Why mention this now? It is because I fear both of you fellows have steadily slid down the slippery slope into blatant partisanship. Bob, you have been editing the Journal’s page since January 1972, and I honestly believe your Republican partisanship never has been as evident as it is now, perhaps because you decided to challenge the legitimacy of the Clinton presidency from its earliest days. Howell, you’ve been editing the NYT editpage for less than 10 years, and perhaps because you find yourself reacting to the Journal’s partisanship, you have increasingly been addressing national or international problems to suit the Democratic party line.

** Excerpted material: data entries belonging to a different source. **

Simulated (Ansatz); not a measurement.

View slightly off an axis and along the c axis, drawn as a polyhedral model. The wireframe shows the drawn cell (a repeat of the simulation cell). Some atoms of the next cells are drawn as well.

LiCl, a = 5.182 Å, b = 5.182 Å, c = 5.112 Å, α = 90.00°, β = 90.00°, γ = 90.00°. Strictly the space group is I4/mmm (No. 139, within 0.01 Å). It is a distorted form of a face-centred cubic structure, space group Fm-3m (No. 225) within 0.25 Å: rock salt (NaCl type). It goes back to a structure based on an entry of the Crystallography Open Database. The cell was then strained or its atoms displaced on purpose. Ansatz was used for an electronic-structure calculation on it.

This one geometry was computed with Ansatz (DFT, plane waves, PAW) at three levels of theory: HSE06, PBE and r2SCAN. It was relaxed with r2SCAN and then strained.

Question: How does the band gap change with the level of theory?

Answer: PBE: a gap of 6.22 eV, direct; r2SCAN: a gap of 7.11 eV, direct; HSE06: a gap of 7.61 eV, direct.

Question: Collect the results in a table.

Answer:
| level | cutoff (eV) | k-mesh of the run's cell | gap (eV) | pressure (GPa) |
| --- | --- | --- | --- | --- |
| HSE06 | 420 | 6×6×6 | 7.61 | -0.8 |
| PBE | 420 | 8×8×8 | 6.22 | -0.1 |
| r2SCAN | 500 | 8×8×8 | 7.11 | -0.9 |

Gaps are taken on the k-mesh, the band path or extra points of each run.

What got me started on this memo, Howell, was your editorial Monday, “Protecting the Earth.” Of course you well know that I believe man-made global warming is a preposterous idea, but that is only because I’ve taken the trouble to take every new wrinkle the global warming crowd comes up with and have it easily demolished by scientists who are not in the business of trying to prove the case. The Times never has done that fundamental work. Your environmental editorial writers ONLY talk to climatologists who have a vested interest in the existence of man-made global warming. Your editorial yesterday, for example, begins with the news that “scientists spotted a patch of open ocean about a mile wide at the North Pole, where the ice is normally six to nine feet deep.” Hey, global warming! This is great for Al Gore! “Global warming, of course, is Mr. Gore’s signature issue, and he is likely to give it a kind of prominence that Mr. Clinton did not. He has already unveiled an ambitious and fairly detailed menu of subsidies and market incentives aimed at helping industry achieve dramatic reductions in greenhouse gases.”

With no attempt to test the argument that there is a patch of open ocean at the North Pole (in the summertime, by the way), your readers -- especially Vice President Gore -- are more firmly persuaded than ever that something must be done, even if it costs a zillion dollars. That is, unless they read the WSJournal yesterday, where atmospheric physicist S. Fred Singer pointed out that “No one from the National Ice Center in Suitland MD has been quoted in the press. Why? Because they would have told that it is normal to see open water in the Arctic Ocean.” Singer is no partisan, Howell, but a true scientist, emeritus professor of environmental sciences at the University of Virginia. He earlier served as the director of the U.S. Weather Satellite Service and as the chief scientist of the U.S. Department of Transportation. If you did not see it in the WSJ, you can read it at http://www.sepp.org/NewSEPP/polaricecap.htm.

For almost 20 years, since James Hansen of the Goddard Space Flight Center wrote a paper saying the earth was being warmed by carbon dioxide, Dr. Singer has been disputing Hansen’s basic scientific theory and his methodology. Now, Hansen concludes that Singer has probably been right. Guess what? Carbon dioxide -- which is not uniquely man-made -- is not the chief culprit after all. Hansen has found at the South Pole -- which hasn't melted yet -- teeny-tiny quantities of a uniquely man-made substance, SF5 CF3, which he claims is a zillion times worse as a greenhouse gas than is carbon dioxide from any source, natural or man-made. So in today's NYT, we see an op-ed by Gregg Easterbrook, a science writer who works for Al Gore's house organ, The New Republic, who makes the deft argument that Gore no longer has to shut down global economic growth with the Kyoto Treaty, because he can now go after "the easy greenhouse gases first," i.e., SF5 CF3. As Easterbrook puts it: "A Kyoto treaty that is fixated on reducing fossil fuel use may never be ratified, but one that goes after methane and SF5 CF3, seems eminently practical, politically."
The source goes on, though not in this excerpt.